Lloyds Banking Group's shock compensation settlement is 'protecting its own'
The decision by Lloyds Banking Group to settle its PPI mis-selling claims has sent shockwaves through the financial services sector.
The biggest surprise of this morning's announcement was the sheer scale of the sum that Lloyds has set aside to settle its outstanding claims: £3.2bn. City analysts that follow Lloyds have been genuinely surprised by the sum.
To put this figure into context, previous estimates suggested that the total compensation bill for all PPI mis-selling would be between £2.5bn and £4bn. As Lloyds had an estimated 25% share of the PPI market, industry sources suggest that the final PPI compensation could top a colossal £12bn.
“The total exposure is probably larger than anticipated,” Pinsent Masons partner Alexis Roberts notes.
Biba head of training and compliance Steve White says: “This only indicates the scale of the problem.”

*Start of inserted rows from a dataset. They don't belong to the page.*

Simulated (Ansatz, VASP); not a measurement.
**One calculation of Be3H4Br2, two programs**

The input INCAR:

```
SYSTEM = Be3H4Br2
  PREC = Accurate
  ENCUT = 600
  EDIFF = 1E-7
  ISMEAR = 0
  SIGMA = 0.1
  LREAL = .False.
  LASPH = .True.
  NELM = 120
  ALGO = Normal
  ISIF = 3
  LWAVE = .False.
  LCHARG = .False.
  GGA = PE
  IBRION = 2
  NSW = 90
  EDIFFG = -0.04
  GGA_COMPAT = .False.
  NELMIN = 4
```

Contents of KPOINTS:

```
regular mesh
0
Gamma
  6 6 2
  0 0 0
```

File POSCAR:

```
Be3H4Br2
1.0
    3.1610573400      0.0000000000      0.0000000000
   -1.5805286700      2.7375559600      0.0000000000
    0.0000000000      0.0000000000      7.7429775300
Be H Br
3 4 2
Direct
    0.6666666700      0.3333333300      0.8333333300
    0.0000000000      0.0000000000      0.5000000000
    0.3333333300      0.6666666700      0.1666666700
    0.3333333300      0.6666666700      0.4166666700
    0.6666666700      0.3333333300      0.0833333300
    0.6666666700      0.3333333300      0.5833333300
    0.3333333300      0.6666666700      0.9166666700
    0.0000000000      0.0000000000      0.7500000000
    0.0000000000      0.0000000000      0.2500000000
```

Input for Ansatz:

Shifted liabilities may mean bust brokers
What are the implications of Lloyds' climbdown for brokers’ contributions to the Financial Services Compensation Scheme (FSCS), the fund of last resort for customers who have suffered from mis-selling?
White observes that an earlier decision by Lloyds to quit the PPI market means that its FSCS levy contribution is relatively small compared to the number of policies it has sold. “They are looking after their own rather than contributing to the wider pot,” he says.
Lloyds and other high street banks will be able to shoulder their own compensation payments for PPI mis-selling. However, the headache for brokers is the smaller outfits – typically credit and mortgage brokers – found to have mis-sold PPI products. Such firms could be put out of business by a Lloyds-style jump in compensation payments, meaning that their liabilities will become the responsibility of the FSCS.
White says that the FSA may be forced to raise its assumption that the new rules could lead to 35 business failures. He adds that the ‘tsunami’ of FSCS claims that Biba has been expecting is a lot nearer the beach after today’s announcement.
A smart move for Lloyds
From Lloyds’ perspective, the decision to draw a line in the sand on its PPI claims has been seen as a smart move for recently appointed chief executive Antonio Horta-Osorio.
It puts behind him one of the legacies of his predecessor Eric Daniels’ troubled tenure at the bank’s helm, which included the controversial merger with HBOS. John-Paul Crutchley of UBS says: “The £3.2bn cost of PPI redress is a very significant number but puts Lloyds at the forefront of the industry in terms of dealing with this issue.”
Wider implications
Taking a wider perspective, the statement from Lloyds Banking Group raises questions over the next steps in the British Bankers Association (BBA)’s judicial review of the FSA’s recently introduced rules governing PPI mis-selling.
The BBA has until Tuesday next week to lodge an appeal against the High Court’s verdict rejecting its challenge.
The ‘Big Four’ high street banks, which call the shots within the association, are understood to be divided on whether to pursue legal action on the issue. Lloyds has already run up the white flag with today’s announcement to settle.
Barclays is also understood to be reluctant to pursue the BBA challenge, but HSBC is still keen to appeal. White says: “It suggests that this could be the end of the road for the judicial review.”